28 January 2020, 11:03
2 for's and 3 if's did the trick for me.
Usman Full Stack Developer at QA
5 July 2021, 10:06
interesting, i used three fors and one if/else First for to fill in the array, Second to get the even sum value, Third to get the odd sum value, Lastly do a simple if/else.
Justin Smith
Level 8 , United States
13 November 2019, 06:25
The requirements should state the value of the odd/even index, not the odd/even element. "The program should display "Odd-numbered houses have more residents." if the sum of odd array elements is greater than the sum of even ones." It could be confused for figuring out if the element itself is even or odd, which isn't what the task is looking for.

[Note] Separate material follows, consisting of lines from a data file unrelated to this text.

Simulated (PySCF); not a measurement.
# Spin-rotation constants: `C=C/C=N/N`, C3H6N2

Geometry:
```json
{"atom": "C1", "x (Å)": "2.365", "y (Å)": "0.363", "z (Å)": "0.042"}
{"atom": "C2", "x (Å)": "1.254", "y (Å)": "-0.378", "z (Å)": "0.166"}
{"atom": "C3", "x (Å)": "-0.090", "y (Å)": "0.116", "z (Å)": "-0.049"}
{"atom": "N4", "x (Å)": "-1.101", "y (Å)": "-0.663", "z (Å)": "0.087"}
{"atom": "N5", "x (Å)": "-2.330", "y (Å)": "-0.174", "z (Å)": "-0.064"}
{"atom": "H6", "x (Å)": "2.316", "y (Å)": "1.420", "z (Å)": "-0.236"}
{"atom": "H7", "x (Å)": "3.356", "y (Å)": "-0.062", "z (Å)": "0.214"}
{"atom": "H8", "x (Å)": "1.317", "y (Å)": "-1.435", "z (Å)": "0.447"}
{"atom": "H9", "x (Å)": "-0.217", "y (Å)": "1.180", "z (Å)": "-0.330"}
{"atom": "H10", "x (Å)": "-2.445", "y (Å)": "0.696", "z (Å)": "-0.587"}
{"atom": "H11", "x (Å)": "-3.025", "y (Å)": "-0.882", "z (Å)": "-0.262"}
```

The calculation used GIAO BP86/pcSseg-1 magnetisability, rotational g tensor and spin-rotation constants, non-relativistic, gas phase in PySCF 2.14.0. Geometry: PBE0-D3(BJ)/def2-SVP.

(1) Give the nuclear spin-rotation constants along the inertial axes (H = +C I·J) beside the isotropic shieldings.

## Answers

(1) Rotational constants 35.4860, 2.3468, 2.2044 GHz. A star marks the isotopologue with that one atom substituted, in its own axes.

Level 37 , Tampa, United States
25 August 2021, 18:26
It says "the sum of"... it doesn't say if the element itself is even/odd
Tommy Guinness
Level 15 , Newcastle West, Ireland
10 October 2019, 21:59
/* Comment has been deleted */
Roman
Level 41
11 October 2019, 06:31
Posting the solution in the comments is prohibited.
Tommy Guinness
Level 15 , Newcastle West, Ireland
10 October 2019, 21:45
Getting correct output, still shows not working. What wrong?
Roman
Level 41
11 October 2019, 06:31
If you need help, something isn't right in your code, the server won't accept your solution (even if you are 100% sure that it is correct). Describe your question/issue in the HELP section at codegym.cc/help.
Goff
Level 8 , Berlin, Germany
10 October 2019, 02:47
Just a tip: you may read input in pairs, even house - odd house.